(Phor extra-reading plesar, read “tion” as “sun” and “f” sounds with “ph”)
In the backside of every Hindi “fillum,” there is a “pharmoola.”
Underwear Indian, bathroom western but business inside is about toilet paper and inspiration.
Pardon the Phlavour, but Hindi fillums out of Yash Raj are smelling like morning ablution. There’s always a sitting, a loud hearing and then, there is a release.
Tashan is like that wonly.
I knowing Tashan is tribute to pharmoola fillums of Ballywood. But by God, right intention but loses direction. Many nice situation but not holding attention. Reason: Déjà vu and John Woo ishtyle. We seen that, done that. We also having DVD player. We have slow motion button on remote control. Mastana (Naseeruddin Shah) in Bombay Boys ispeaking Englis like this also.
So what is new in Tashan? Introduction… Bindaas half-a-first scene (until the car goes off the cliff in cartoon effect) intercutting between Kabhi Kabhi Mere Dil Main and Highway to Hell, muchos nothing. By nothing, I talking about Kareena Kaboob in and as beach bums in neech bikini. Zero per cent fat, 80 per cent cleavage, 100 per cent mileage, no wastage of her footage. The bigger size the movie, the smaller size the costume.
Today children seeing what we earlier finding only in James Bonda movies. How things have changed far better or worse. Anil Kapoor was hairy-chested Lakhan in Ram Lakhan. Now Lakhan Singh in transparent vest hiding his shaved boobies in Tashan. In movies today, no matter hero or heroine, you need to wax chest more than eloquence.

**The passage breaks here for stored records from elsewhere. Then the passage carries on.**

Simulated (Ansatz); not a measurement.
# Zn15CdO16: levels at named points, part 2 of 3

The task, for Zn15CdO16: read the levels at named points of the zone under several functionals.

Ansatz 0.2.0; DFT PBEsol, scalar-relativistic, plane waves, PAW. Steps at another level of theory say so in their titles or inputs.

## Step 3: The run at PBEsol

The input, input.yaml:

To tell more about story in briefs… Saif Ali Khan after much talking to camera, forgets continuity of biker moochen, and tells us he got into the situation because he agreed to take Englis tution for Bhaiyyaji, not knowing that he was actually being used and double crossed by cheatercock bikini bitch. How? Because screenwriter-director mistakes Call Centre to be Telephone Exchange.
Finding this logic, Saif Ali Khan runs out of shooting set but camera follows. And, Bhaiyyaji calling Ganga Kinaare Waala.
Enter Akshay Kumar with double surname: Bachchan Pande as Ravan with shades, beating writer for corny dialoguebaazi. “Ramayan was written by Tulsidas. I only writing screenplay,” argues writer. Understanding? Yes, pharmoola of Hindi fillums was written by Salim-Javed. Vijay Krishna Acharya wonly recycling pharmoola, pleading innocence?
Hindi cinema heroine has no common sense. Even if she cheatercock, she tell truth about next destination: phather’s last rites in Haridwar. Khiladi and Anari go on road trip again to cut back to bindaas first scene… setting stage for interval with girl in between triangle.
Everything is from the Ballywood book of pharmoola (From Don to Deewar to Kala Pathar to Ram Lakhan to Mr. India to Main Khiladi Tu Anadi) but underwear, look and pheel of the fillum is Hollywood. Like Jimmy saying, in our Hindi fillum, we have a song for everything.
All elements of pharmoola you will find in Tashan. But no soul, only villain who is asshole. Like all the fillums, villain has big den with water-stream running for motor-boat stunts and machine guns only for showing, strictly not for using during climax action. Also if they fire gun, they all must miss or what is the fun?
By God, Saif is uper-cool, Kareena sooper-hot, Anil what-not and Akshay all heart. Apart from these four, it is a wild bore. But the kitschy look, the dhinchak music, the naach-gaana, the Englis ka bajaana, Kareena’s trip to the cabana and the occasional line-marna (especially the proposal to bend like Beckham) makes Tashan an alternative in these times of starvation. Expect nothing. Get more.